Original photo credit: Tampa Bay Times
Just a day after headlines trumpeted his promise to suspend his campaign during Hurricane Michael, Andrew Gillum, the Democrat nominee for governor, began waging a secretive campaign using the crisis as a backdrop to target voters on Facebook and other social media platforms. The controversial strategy involved staged photo ops and a series of attack ads and other videos that either attacked Gillum’s opponent, Republican Ron DeSantis, or promoted Gillum’s hurricane response efforts.
All of these highly coordinated campaign activities began within hours of Gillum condemning Republicans for airing a television ad that called attention to his poor performance during 2016’s Hurricane Hermine. He complained the timing of the Republican ad was unfair and in poor taste because he was busy prepping for Hurricane Michael’s landfall.

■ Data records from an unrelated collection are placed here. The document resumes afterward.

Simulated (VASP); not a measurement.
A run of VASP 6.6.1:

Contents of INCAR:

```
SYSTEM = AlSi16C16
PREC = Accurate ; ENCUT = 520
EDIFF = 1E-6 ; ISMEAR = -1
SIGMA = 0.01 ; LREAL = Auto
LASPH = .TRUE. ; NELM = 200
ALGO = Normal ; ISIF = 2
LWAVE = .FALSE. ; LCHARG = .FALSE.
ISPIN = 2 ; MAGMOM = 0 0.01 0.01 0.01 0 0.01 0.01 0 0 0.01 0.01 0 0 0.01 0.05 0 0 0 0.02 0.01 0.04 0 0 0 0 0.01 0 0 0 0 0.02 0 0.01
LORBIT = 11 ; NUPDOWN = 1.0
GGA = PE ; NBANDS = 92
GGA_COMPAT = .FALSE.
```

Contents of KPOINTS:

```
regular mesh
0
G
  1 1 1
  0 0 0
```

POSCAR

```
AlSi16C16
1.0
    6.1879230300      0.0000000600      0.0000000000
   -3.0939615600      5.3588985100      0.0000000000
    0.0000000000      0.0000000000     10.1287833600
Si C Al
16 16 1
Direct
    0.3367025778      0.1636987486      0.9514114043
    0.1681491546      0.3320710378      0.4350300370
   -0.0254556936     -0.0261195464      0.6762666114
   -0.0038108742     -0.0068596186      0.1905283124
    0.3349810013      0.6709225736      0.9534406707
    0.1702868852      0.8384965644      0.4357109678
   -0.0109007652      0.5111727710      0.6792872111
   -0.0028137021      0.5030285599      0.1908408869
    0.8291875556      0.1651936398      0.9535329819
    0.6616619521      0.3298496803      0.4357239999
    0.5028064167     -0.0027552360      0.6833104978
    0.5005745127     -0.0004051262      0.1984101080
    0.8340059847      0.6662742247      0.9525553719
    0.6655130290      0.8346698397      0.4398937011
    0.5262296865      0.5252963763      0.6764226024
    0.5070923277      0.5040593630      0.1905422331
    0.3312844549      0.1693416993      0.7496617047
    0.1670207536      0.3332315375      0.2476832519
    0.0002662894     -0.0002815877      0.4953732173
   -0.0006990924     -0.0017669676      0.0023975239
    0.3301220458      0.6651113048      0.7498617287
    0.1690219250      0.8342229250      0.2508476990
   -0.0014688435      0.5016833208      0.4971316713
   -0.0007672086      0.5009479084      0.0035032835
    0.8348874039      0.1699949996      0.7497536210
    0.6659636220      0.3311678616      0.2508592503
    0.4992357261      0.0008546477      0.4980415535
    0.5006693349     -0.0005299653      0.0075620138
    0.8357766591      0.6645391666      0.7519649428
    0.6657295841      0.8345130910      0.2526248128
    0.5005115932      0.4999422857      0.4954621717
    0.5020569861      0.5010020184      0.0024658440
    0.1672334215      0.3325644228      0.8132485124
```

The GOP ad in question pointed out Gillum’s failures in 2016 during what turned out to be a relatively weak Hurricane Hermine, with wind-speeds registering less than 70 miles per hour at ground level when it made landfall, and weakening even further as it moved toward Tallahassee. Despite the weakness of the storm, it caught Tallahassee unprepared and Gillum was roundly criticized for his failures, including communication breakdowns between the city, county and state. The failures proved costly, leaving thousands in Tallahassee without power for six days after the storm, while some residents were forced to wait up to nine days.
Fast forward to early this week, when Gillum launched at least 30 different versions of a blatantly deceitful video attacking Ron DeSantis. The video began airing on Facebook on October 8th, the day after Gillum claimed he was suspending his campaign. According to Facebook records, Gillum spent an estimated $20,000 pushing the digital-only ads to all voter age groups in Florida, with a slight bias toward women. The ads have garnered hundreds of thousands of impressions since October 8th.
The video in the ad features newly elected fellow Democrat Sheriff Walt McNeil, who criticizes DeSantis for calling attention to Gillum’s failures during Hurricane Hermine. But McNeil himself blatantly lies to viewers when he condemns the practice of using hurricane-related ads to attack political opponents:
“Ron DeSantis is lying about Mayor Andrew Gillum. And I’m appalled he’s using hurricanes to score political points.”
McNeil ran his own hurricane-related attack ads to defeat then-incumbent Sheriff Mike Wood during the 2016 race for county sheriff. The attack ads were based on Wood’s use of county-owned generators being deployed at the private residences of county officials during the storm. That story was first published by The Capitolist.
Some of the other ads paid for by Gillum this week repeatedly used Hurricane Michael as the backdrop for portraying Gillum as a proactive politician. Dozens of different ads feature Gillum appearing on CNN during multiple cable TV appearances talking about Hurricane Michael before and after the storm.
Gillum’s storm-related photo ops, too, have generated controversy this week among Facebook users who openly accused Gillum of faking at least one such stop. A photo depicting Gillum holding a large tree branch became the subject of much analysis and speculation over the past day. Commenters noted Gillum’s apparently never-before-used work gloves and called attention to the fact that he was dragging around a large but lightweight branch – (the heavier ones have green leaves and are filled with water):
To be fair, politicians do photo ops all the time, even during major catastrophes like Hurricane Michael. But most are better at it than Andrew Gillum. One observer, who was in the area and saw this one unfold, provided The Capitolist with a first-hand account claiming that the photo below was entirely staged:
“The picture of Gillum ‘working’ was taken in my neighborhood. He was there long enough to get the footage of him helping, and then left,” said the woman, who asked not to be identified, citing fears that she would be attacked by Democratic operatives if her name was published.
Still, there is ample evidence that Gillum isn’t kicking back with his feet propped up, sipping ice-cold lemonade while 150,000 gallons of raw sewage spills into his city.
No…Gillum isn’t out there campaigning. No sir. He’s just making certain that Florida voters see him taking a selfie while leading utility trucks down the street, or making sure the Tampa Bay Times (which endorsed him) is on hand to verify that he and his chief of staff needed two tries and 45 minutes
to cut a tiny branch clear a street(!) with a large chain saw:
— Lawrence Mower (@lmower3) October 11, 2018
Politicians are going to engage in photo ops. Politicians are going to campaign. But some politicians, like Andrew Gillum, are going to do badly staged photo ops while complaining that their opponent shouldn’t be campaigning at all.
Meanwhile, Tallahassee residents just want Gillum to stop complaining and get the power restored, hopefully a lot faster than two years ago.